The Thompson Cooperation Principle

July 1, 2004
Much has been discussed in recent years about manufacturers creating their own rental channel and few have done it more effectively than pump manufacturer

Much has been discussed in recent years about manufacturers creating their own rental channel and few have done it more effectively than pump manufacturer Thompson Pump. But calling Thompson Pump a manufacturer that created its own rental channel is not an accurate description of what Thompson is all about.

While many rental people know Thompson as a manufacturer they see at rental shows, many don't realize that Thompson Pump was a rental company before it was a manufacturer, and rental services account for about 80 percent of its revenues. Founder George Thompson was a kind of tinkerer and inventor, who himself performed pump services while working on developing his own pumps. But Thompson's approach to manufacturing was not that of somebody developing or fabricating a product and then trying to market it. Thompson began manufacturing because he couldn't find the right pumps on the market for the applications he wanted to perform, and as he got into rentals, he wasn't happy with the products that were available and decided to make his own. Thompson Pump has since become known as a high-quality manufacturer of highly specialized pumps, but it essentially started out as a rental company and continues to be one first and foremost.
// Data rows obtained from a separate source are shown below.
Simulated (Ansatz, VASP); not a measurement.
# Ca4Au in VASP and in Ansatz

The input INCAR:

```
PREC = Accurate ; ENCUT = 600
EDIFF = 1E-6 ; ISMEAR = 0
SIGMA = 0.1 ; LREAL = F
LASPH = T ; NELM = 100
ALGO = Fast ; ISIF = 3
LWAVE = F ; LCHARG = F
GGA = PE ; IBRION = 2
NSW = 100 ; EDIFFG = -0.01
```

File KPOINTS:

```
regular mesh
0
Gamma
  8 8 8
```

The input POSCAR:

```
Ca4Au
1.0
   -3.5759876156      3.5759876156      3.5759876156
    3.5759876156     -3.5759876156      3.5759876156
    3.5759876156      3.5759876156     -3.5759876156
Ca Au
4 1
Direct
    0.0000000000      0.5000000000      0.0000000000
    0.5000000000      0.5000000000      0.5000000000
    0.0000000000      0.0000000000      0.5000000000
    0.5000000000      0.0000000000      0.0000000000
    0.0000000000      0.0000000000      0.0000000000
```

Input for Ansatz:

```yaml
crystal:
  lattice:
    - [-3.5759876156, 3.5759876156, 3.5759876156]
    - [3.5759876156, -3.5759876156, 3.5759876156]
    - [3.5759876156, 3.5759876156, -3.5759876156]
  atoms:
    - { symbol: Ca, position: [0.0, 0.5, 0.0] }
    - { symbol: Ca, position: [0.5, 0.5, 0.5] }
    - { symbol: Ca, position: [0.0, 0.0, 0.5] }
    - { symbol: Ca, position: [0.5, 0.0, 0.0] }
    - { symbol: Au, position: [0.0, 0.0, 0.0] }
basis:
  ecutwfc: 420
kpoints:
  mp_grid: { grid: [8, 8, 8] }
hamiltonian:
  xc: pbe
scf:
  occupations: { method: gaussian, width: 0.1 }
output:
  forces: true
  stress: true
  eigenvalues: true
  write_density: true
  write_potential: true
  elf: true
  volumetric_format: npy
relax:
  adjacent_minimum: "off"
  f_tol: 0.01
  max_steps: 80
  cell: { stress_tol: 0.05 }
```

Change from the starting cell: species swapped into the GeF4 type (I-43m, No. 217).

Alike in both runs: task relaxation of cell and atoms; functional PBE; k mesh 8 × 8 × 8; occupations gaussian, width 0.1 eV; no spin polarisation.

Thompson's presence in the rental market has spread across the country. While it sells a lot of product to United Rentals, Cat Rental Stores as well as smaller rental companies, Thompson has found the rental/manufacturing formula that works. Thompson isn't trying to compete with those rental companies, in fact it tries to avoid it. The typical United Rentals or Cat Rental Store customer is a contractor that specializes in some aspect of construction but needs to do some pumping as part of a job, whereas the typical Thompson customer is a dewatering or wellpoint contractor that specializes in that area. Thompson often re-rents to rental companies, offering the kind of pump expertise that general rental specialists wouldn't have, or works with them on a shared rental basis.

While researching this month's cover story on Thompson Pump, I had the opportunity to interview its CEO Bill Thompson. During our conversation, Thompson emphasized strongly the growing importance of rental in North America and globally. Thompson, who grew up in the pump business and worked closely with many rental companies as a supplier and partner on projects, reflects his company's profound commitment to the rental concept, which he sees as growing. He maintains contacts with many contractors and finds that the numbers embracing rental are on the rise. As he says, contractors think about tax laws, depreciation concerns and future utilization forecasts, and when they weigh those issues along with their ability to properly maintain and support the equipment, the overwhelming evidence supports the growth of rental.

Thompson — who along with his father George, and his late brother George Jr., grew the company with the philosophy of cooperation with rental companies rather than competition against them — has been observing rental companies for decades and has some definite views of what makes this industry successful. Also viewing rental companies from the point of view of a manufacturer, Thompson says he would like to see rental companies make strong commitments to service, maintenance, support and spare parts availability, and is concerned that not enough are willing to make the commitment required to offer those services and guarantee quality. He also urges rental companies to take advantage of the training that manufacturers offer. He has seen, and other manufacturers have spoken of the same problem, rental companies saying they want the training, but when it is offered, they find themselves too busy to accept it. It is hard to spare personnel when business is hot, but in the long run that training will serve rental companies very well and will make up for any lost time during busy weeks.

As for Bill Thompson's positive thoughts on the potential for future growth of rental, I couldn't agree more. But I also believe that that growth can only go hand in hand with the quality of the service rental companies offer. Every time a rental company offers quality service, with equipment that is well-maintained and the knowledge and expertise to help customers solve problems, the potential for the whole industry increases. But when shoddy indifferent service and equipment are offered, the opposite occurs. And that choice is made by every rental center on a daily basis.